Why Proxyware CPO Sarah Ralston Joined the Child Safe Tech Alliance Board of Directors—and What She Wants Parents to Know
When Sarah Ralston talks about child-safe technology, she isn’t speaking in abstractions or policy jargon. She’s speaking as someone who has spent years inside the systems that power today’s digital world — and who understands, firsthand, how easily those systems can be misused when children are involved - especially considering she is mother to 5 boys.
“This mission is personal for me as a parent, to help other parents protect their children, after seeing how the internet has impacted my kids.”
Now joining the board of the Child Safe Tech Alliance, Ralston brings a clear message she believes every parent deserves to hear: the technology our kids interact with daily is far more complex, persuasive, and risky than most adults realize — and the responsibility to protect children cannot rest on parents alone.
“These systems were never designed with kids in mind”
From social platforms and gaming ecosystems to AI-powered tools embedded in homework, chat, and search, Ralston has seen how modern technology is optimized — not for child development, but for engagement, data collection, and scale.

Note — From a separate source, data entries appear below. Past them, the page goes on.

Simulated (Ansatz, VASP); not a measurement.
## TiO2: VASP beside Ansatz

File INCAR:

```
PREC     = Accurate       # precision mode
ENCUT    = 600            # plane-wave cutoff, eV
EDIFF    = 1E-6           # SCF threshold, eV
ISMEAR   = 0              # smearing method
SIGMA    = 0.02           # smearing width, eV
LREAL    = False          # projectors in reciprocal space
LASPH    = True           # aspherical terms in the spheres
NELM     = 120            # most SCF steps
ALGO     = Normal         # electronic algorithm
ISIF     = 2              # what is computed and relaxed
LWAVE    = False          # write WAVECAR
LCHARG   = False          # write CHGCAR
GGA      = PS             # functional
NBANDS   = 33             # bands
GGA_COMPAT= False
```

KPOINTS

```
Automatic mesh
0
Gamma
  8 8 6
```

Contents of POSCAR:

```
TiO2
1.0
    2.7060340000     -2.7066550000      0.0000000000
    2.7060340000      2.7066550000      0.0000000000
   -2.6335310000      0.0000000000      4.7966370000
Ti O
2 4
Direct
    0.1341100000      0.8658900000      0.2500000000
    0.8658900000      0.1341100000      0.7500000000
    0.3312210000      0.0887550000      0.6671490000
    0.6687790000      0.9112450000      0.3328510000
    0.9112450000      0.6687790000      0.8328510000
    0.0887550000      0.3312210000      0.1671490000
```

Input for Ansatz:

“Parents assume there are guardrails,” she often explains. “But many of the systems kids are using were designed for adults, then lightly adjusted for younger users — if adjusted at all.”
Her work in privacy, product operations, and cybersecurity has given her visibility into how data flows behind the scenes, how easily personal information can be inferred, and how bad actors exploit open systems. For children, she says, that combination is especially dangerous.
The risks parents don’t see — but kids face every day
Ralston emphasizes that today’s threats aren’t limited to explicit content or obvious predators. The risks are quieter, more sophisticated, and often invisible:
AI tools that confidently provide misinformation or inappropriate guidance
Scams and grooming tactics that look like games, homework help, or peer interaction
Platforms that collect behavioral data long before a child understands consent
Algorithmic feeds that shape self-image, attention, and decision-making
“Kids don’t have the context adults do,” Ralston notes. “They don’t know when they’re being manipulated, tracked, or nudged toward harmful behavior — and that’s not a failure on their part. It’s a design failure.”
Why parents can’t solve this alone
One of Ralston’s strongest beliefs — and a core reason she joined the Child Safe Tech Alliance — is that placing the full burden of online safety on parents is unrealistic and unfair.
“No parent can audit an algorithm or reverse-engineer an AI system,” she says. “We shouldn’t expect them to.”
Instead, she advocates for child-first design standards, clearer accountability for technology providers, and policies that reflect how kids actually use technology today — not how lawmakers imagined the internet decades ago.
Her experience building and evaluating technology solutions gives her a practical lens: safety must be built into systems from the start, not added as an afterthought or left to parental controls that are easy to bypass.
What Sarah wants parents to ask — and demand
Ralston encourages parents to shift from feeling overwhelmed to feeling empowered by asking better questions:
Who built this technology, and for whom?
What data is being collected about my child — and why?
What happens when my child encounters something harmful?
Are safety features real protections or just checkboxes?
She also believes parents should demand more transparency from schools, platforms, and policymakers — and support organizations working to raise the baseline for child safety across the tech ecosystem.
A child-first future starts with honesty
For Ralston, joining the Child Safe Tech Alliance isn’t about fear-mongering or banning technology. It’s about honesty.
“Technology isn’t going away,” she says. “Our responsibility is to make sure it grows up alongside our kids — not at their expense.”
Her voice on the board brings something essential: a deep understanding of how modern tech works, paired with empathy for families navigating a system they never asked to manage alone. That combination, she believes, is what will move child safety from intention to reality.